Engineering Service, Inc.
We've used the same methods to compress video for nearly thirty years. The next change will be a big one.
I think it's time for a change. Paradigm might be a word used far too often and mostly inaccurately, but that's what we need a change of. I don't want to seem ungrateful because, within the current paradigm, codecs have done a pretty good job. I mean, I can watch 8K videos over my telephone line. That's an achievement by any measure. It almost shouldn't be possible, and it wouldn't be without a stack of interdependent techniques, which, layer upon layer, bring us fast broadband and beautiful pictures.

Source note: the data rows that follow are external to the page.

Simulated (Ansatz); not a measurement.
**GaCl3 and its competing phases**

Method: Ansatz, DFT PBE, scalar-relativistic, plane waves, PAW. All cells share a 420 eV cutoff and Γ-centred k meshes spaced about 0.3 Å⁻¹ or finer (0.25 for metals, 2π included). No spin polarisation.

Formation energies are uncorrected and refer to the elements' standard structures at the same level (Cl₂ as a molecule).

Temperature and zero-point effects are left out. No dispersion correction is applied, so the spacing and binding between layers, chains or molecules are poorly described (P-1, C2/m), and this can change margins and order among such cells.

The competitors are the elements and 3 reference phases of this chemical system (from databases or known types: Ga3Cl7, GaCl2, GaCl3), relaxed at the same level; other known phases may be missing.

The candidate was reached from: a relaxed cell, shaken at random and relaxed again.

So why is it time for a change? I'd say for two reasons. First, the current codec paradigm is based on mathematics done with pixels. Pixels aren't a natural fit for the world we live in, nor for our brains, nor, should I say, our cognitive methods. Second, codecs know nothing about what it is that they're compressing. Does that sound strange to you? I'll explain.
Codecs are content-agnostic because they don't care if they're working on a clip of a courtroom drama or surgical procedure. Nor do they care if the clip is about a swan in flight or a boxing match. They're all just pixels. The only sense in which codecs care about content is when that content is difficult to compress: like a forest in a snowstorm or a horse race with a "difficult" background. The first of these examples has too much randomness (it's hard to distinguish between a bunch of snowflakes and random noise), and the second simply has too much rapidly-changing information. But neither of those content-related concerns are concerned with what the content is "about".
How's AI going to help here? It goes without saying that AI and its close cousin, machine learning, aren't trivial to understand, but by looking at some examples, it's not too hard to see how it might be useful to us.
Smart codecs arise
There are already some cases of AI at work on real-time video. For a while now, Nvidia has been showing a video-calling application that can make the participants seem as though they're looking at the camera, even when they're not. It's good enough for it not to draw attention to itself.
Alongside that, AI can now produce photorealistic images based on spoken commands. "Show me a penguin building a quantum computer" will indeed create a picture of an aquatic antarctic bird designing plumbing for Qubits.
For several years, a website called "thispersondoesnotexist.com" has been producing photorealistic images of people it has essentially just made up. Each time you refresh, you're presented with another "person". None of them exists. They're the product of a massively trained AI that just 'knows" what people tend to look like.
New tools like Google's Imagen take the art of "imagining" a photorealistic scene still further. And as the techniques improve - rapidly, inevitably, it seems - they work at higher and higher resolutions. I can't help feeling that if they're so good at making photorealistic images of something that's never existed, what would happen if you asked the same kind of AI to make the best possible picture of something you're currently showing it?
Wait, what? Does that even make sense? Yes, completely. There's a word for it: re-synthesis.
With resynthesis, you take something that already exists and rebuild it from scratch, to match or exceed the fidelity of the original. AI would use the same methods it employs to build fantasy images and apply them to real ones. This poses an obvious question: what's the point? The answer is that AI doesn't "think" in pixels. Instead, it harnesses the power of conceptual patterns. The more detailed the patterns, the better the results, but it's still not made from pixels. My expectation is that if you train an AI with enough experience of the natural world - or, more to the point, what things are supposed to look like in the real world, then it should be able to reproduce an existing scene based on its "knowledge" of what the essence of that scene must be.
An AI codec won't have a "resolution" as such. Like Postscript, it will be able to output at any resolution. Its frame rate will be "any frame rate". The advantages will be huge and transformative. Several paths are leading in this direction already. One of them is Computational Optics. Sony recently predicted that by 2024, smartphone cameras will outperform DSLRs (or their mirrorless equivalents). So much of computational optics is just number crunching. But increasingly, it's going to be based around AI. At which point - and I'm not even sure you'd call it a codec at this point - your video will be stored as concepts rather than pixels. It could be the biggest change since the dawn of digital video.